The proposed framework treats systems as derivative works, requiring disclosure of architecture, datasets, aiming to strengthen contributor influence amid legal uncertainty.
Researchers from Yale university have put forward a new licensing concept that would compel AI developers who train models on open-source code to disclose key elements of their systems, including model design and training data.
The proposal adapts the long-standing “copyleft” principle from the free software movement to address challenges posed by generative AI.
The framework, known as the Contextual Copyleft AI License (CCAI), was detailed in the International Journal of Law and Information Technology. It treats AI models trained on open-source software as derivative works, a classification that could impose reciprocal obligations on developers using such material.

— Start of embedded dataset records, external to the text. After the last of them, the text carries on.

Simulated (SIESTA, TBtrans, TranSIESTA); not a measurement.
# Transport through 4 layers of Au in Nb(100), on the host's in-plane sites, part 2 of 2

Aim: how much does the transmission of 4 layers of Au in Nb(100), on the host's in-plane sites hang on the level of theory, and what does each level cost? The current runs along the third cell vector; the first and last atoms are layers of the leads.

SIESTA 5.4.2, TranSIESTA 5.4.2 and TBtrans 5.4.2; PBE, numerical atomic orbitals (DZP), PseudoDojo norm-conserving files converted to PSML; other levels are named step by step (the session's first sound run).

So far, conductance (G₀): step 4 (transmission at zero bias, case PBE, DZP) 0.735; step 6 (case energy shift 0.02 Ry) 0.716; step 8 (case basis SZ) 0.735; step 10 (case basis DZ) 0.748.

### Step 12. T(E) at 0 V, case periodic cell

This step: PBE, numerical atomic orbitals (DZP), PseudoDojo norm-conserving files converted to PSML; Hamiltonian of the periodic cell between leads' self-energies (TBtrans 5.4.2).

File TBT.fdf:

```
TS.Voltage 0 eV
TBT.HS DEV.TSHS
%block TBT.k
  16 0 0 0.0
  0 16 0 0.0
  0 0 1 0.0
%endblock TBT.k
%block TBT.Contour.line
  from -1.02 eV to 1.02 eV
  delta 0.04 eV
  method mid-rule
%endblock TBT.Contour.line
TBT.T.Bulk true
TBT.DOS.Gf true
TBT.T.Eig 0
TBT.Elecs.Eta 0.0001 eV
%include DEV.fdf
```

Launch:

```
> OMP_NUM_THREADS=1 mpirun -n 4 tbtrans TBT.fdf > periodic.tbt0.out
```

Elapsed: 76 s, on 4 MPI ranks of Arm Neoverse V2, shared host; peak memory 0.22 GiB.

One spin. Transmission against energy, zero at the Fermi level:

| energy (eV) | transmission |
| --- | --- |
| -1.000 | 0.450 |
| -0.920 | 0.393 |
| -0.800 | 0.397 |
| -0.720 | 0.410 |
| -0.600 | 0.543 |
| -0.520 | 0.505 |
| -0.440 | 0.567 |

According to Grant Shanklin, a researcher at Yale’s Digital Ethics Center, the approach is intended to give open-source contributors greater influence over how their code is used in AI development. He noted that extending copyleft to AI could also encourage a broader ecosystem of tools aligned with open-source principles. Shanklin co-authored the paper with Emmie Hine, Claudio Novelli, Tyler Schroder, and Luciano Floridi, who leads Yale’s Digital Ethics Center.
Copyleft licenses like the GNU General Public License require that any derivative software remain open under similar terms. The proposed CCAI applies this logic to generative AI by treating elements such as model architecture and training datasets as outputs derived from the original codebase, thereby attaching transparency requirements.
The licensing concept comes at a time of increasing friction between commercial AI developers and the open-source community, as firms have trained models on publicly available code without offering equivalent transparency or sharing benefits with contributors. The Yale paper examines both the legal viability and policy rationale of extending copyleft into the AI domain. The authors argue that such a framework could reinforce core open-source values if integrated with broader AI governance efforts.
However, the concept remains theoretical. No finalized license text has been issued, and courts have yet to address whether AI models can be legally treated as derivative works of their training data. Adoption by major open-source projects or platforms — and the likelihood of surviving legal scrutiny — remains uncertain.